Disney on Ice acrobat: ‘We’re doing it for the kids’

Adam Kezele tumbled into his job with Disney on Ice.

He’s one of a half-dozen acrobats who perform in “Mickey’s Search Party” at the Spokane Arena this weekend.

In the show, the hunt is on for Tinker Bell, who’s missing after Captain Hook tried to steal her magic. That search winds through several Disney stories, including “The Little Mermaid,” “Beauty and the Beast,” “Moana,” “Toy Story” and “Coco.”

There’s a lot that’s different about this show than previous Disney on Ice shows, Kezele said. The addition of acrobats is one, and it’s the first time that “Coco” has been part of the storyline. Plus, this show is far more interactive, he said.
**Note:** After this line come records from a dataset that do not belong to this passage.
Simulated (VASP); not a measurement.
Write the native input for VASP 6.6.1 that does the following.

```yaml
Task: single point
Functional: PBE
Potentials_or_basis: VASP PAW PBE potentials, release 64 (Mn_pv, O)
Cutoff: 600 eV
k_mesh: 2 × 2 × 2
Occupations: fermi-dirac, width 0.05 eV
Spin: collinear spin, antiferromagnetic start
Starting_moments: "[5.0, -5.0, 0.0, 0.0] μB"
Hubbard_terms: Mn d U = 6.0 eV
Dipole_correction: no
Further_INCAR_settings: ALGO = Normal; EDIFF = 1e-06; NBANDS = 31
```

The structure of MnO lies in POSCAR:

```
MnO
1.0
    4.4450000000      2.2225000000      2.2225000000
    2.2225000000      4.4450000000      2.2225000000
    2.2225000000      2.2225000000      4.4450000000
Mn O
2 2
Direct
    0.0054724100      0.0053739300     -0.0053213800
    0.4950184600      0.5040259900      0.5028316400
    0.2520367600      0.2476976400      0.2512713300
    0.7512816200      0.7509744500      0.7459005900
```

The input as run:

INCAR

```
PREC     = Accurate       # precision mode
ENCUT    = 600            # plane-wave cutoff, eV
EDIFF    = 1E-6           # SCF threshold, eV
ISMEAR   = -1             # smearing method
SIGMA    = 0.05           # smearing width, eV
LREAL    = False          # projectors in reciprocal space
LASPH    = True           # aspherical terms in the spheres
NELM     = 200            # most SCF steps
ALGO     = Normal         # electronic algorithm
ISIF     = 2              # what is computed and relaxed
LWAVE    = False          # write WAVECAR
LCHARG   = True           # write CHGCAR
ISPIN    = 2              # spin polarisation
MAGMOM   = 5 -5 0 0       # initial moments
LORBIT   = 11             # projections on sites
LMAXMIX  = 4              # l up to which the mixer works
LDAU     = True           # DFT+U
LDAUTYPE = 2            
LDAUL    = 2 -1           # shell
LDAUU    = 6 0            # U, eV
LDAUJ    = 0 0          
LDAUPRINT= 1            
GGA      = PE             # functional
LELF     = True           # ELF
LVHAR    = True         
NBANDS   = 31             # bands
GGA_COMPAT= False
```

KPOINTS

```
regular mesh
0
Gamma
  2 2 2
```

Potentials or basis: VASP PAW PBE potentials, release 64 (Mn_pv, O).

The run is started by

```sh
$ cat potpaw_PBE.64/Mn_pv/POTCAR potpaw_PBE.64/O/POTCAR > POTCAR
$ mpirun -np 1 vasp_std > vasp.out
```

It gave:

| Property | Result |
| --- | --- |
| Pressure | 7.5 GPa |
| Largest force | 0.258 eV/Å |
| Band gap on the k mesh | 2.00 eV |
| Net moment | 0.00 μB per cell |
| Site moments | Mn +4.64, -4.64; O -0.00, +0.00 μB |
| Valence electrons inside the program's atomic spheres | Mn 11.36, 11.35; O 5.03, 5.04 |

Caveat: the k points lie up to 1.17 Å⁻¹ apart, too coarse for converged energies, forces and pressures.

“The shows typically break the fourth wall, but this one, we cross it. We’re in the audience, we’re interacting with people,” Kezele said.

Two hosts will be in the audience, on mic, getting help from kids for the show. And some lucky kids will even make it onto the ice.

During “The Little Mermaid” scene, “They get to sit in the little submarine and get pushed around the ice, so they’re literally in the middle of the production number,” he said.

Kezele, 31, grew up in Cleveland, Ohio, but now calls Los Angeles home. After studying theater in college, he moved to New York. While there, he went to circus school, where he learned his acrobatic skills. The skill he didn’t have before starting with Disney on Ice? Skating.

That’s changed, though for the most part he doesn’t skate during the show. Instead, he’s tumbling, climbing ropes or Chinese poles or jumping on the teeterboard.

His favorite part of the show is the “Coco” segment.

“We have these beautiful, beautiful costumes and masks that the skaters come out in, and they basically do authentic dancing on the ice,” he said. “Then the sway polers come out and the black lights come on, and it’s this really, really cool, almost sensory overload of a production number.”

Kezele is one of the people on top of those sway poles – strapped into a saddle on top of an 18-foot fiberglass pole. The poles bend and swing, sending the performers out over the audience. In some venues, he gets close enough to give high fives to kids.

“That is the most fun for me because that’s when I actually get to interact with the crowd.”

And that for him is the whole point of the show.

“We’re doing it for the kids. So when we see or hear the kids reacting to something that we’re doing, that’s what drives us,” he said.

“We basically live off the energy we get from the audience.”